Funding From Income - Regular Savings   

If your school fees have not started yet, or they are still affordable, then save as much as you can now in flexible policies that you can start and stop without penalty (such as ISAs). This will build your savings that can be dipped into when fees become more difficult to fund. 

  

At the point that fees have reached a level where they are no longer affordable from income; then draw from your savings. 

  

If your savings have been exhausted; you might arrange a loan facility secured on the equity in your property; then you can draw down fees and only pay interest on the loan as it is drawn. 

  

Funding From Income; Together With A Lump Sum 

  

In a plan that incorporates both capital and income: the most important planning questions are: 

  

  • How much of the fees do you need to find from your income and how much from capital?  
  • Where does it make greatest sense to use your capital?     

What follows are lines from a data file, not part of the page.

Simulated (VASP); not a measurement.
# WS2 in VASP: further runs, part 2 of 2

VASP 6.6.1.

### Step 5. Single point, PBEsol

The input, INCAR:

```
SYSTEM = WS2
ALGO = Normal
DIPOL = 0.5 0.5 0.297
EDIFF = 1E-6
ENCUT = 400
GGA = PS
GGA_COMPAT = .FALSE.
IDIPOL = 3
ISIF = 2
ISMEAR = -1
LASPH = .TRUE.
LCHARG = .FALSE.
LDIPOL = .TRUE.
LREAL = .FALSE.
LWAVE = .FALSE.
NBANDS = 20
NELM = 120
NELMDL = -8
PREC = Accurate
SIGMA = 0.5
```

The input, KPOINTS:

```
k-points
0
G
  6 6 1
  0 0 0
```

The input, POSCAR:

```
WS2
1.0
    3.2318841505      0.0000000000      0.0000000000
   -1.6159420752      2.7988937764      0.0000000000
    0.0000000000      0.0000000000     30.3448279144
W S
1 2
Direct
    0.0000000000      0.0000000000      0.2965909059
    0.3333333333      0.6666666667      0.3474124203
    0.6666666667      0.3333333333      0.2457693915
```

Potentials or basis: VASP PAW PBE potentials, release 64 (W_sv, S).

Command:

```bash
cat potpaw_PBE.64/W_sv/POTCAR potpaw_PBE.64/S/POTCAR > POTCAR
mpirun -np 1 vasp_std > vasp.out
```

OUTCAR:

One very simple approach to determining a plan structure is to plot your children’s current fees, without allowing for inflation; then plan for the overlapping periods that are the most demanding.  

  

For example: Adam’s fees are currently £ 10,000 p.a. and are payable for a further five years; Eve’s fees commence in one year (currently £ 10,000 p.a.), and are payable for seven years.  The overlapping period commences in one year and lasts for four years. 

  

Income Adequate For One Child’s Fees  - If the planner is currently funding Adam’s fees from income they might apply capital to the period the school fees overlap, the likely requirement for capital is £ 40,000 (4 x £ 10,000). Then, when Adam’s fees cease Eve’s fees are paid from income.   

  

Income Comfortably Funds One Child’s Fees - If the planner is comfortably funding Adam’s fees from income, then they might increase their payments from income to a higher level, say £ 12,000 p.a.  This would top up savings for one year. The likely requirement for capital is £ 32,000 (4 x £ 8,000) which could be replenished once Adam’s fees have ceased. 

  

Income Falls Short Of Funding One Child’s Fees - determine the level of fees you can afford and apply capital to the shortfall and the period the school fees overlap.  If they wish to fund £ 8,000 p.a. from income, then the likely requirement for capital is £ 64,000 (5 x £ 2,000 + 4 x £ 10,000 + 7 x £ 2,000). 

  

Income & Capital Falls Short Of Funding Both Children’s Fees - determine the level of fees you can afford and apply capital to the shortfall and the period the school fees overlap.  When the capital is exhausted you might consider taking a loan drawn down against the equity in your property, in this way interest is only paid on the loan as it is drawn. 

  

These strategies assume school fee inflation is offset to some degree by inflation and that the return on capital approximately equals fee inflation. 

  

Funding Fees From A Single Capital Payment - as a rule of thumb… to calculate the capital required to fund fees from a single lump sum payment you might use the total of the uninflected fees.  The likely requirement for capital is £ 120,000 (5 x £ 10,000 + 7 x £ 10,000). 

  

Many independent schools offer discounts where some or all a child's fees are paid in advance; this is commonly known as Composition Fees.  Capital applied in this way is immediately removed from the investor’s estate; which has potential IHT planning implications.  

  

Spread The Cost - many parents will experience difficulties in funding school fees from taxed income and it may become necessary to borrow to fund fees. 

  

Some planners suggest raising capital, which is then invested to fund the school fees.  This is a higher risk approach however, than arranging a credit line and only drawing a loan down as required.   

  

The effect is to spread a proportion of the fees over a longer period; which can help make to make school and university fees, more affordable.  

Children’s Interest Taxed As The Parents  - If parents invest for the benefit of their own child, aged under 18, the income arising from the investment is taxed as if it were the parents.  However, a parent can utilise a child’s capital gains tax allowance (£ 9200 2008/09).

  

Grandparent Planning - Grandparents (and others) can, not only utilise the child’s personal income and capital gains tax allowances, there can also be Inheritance Tax savings.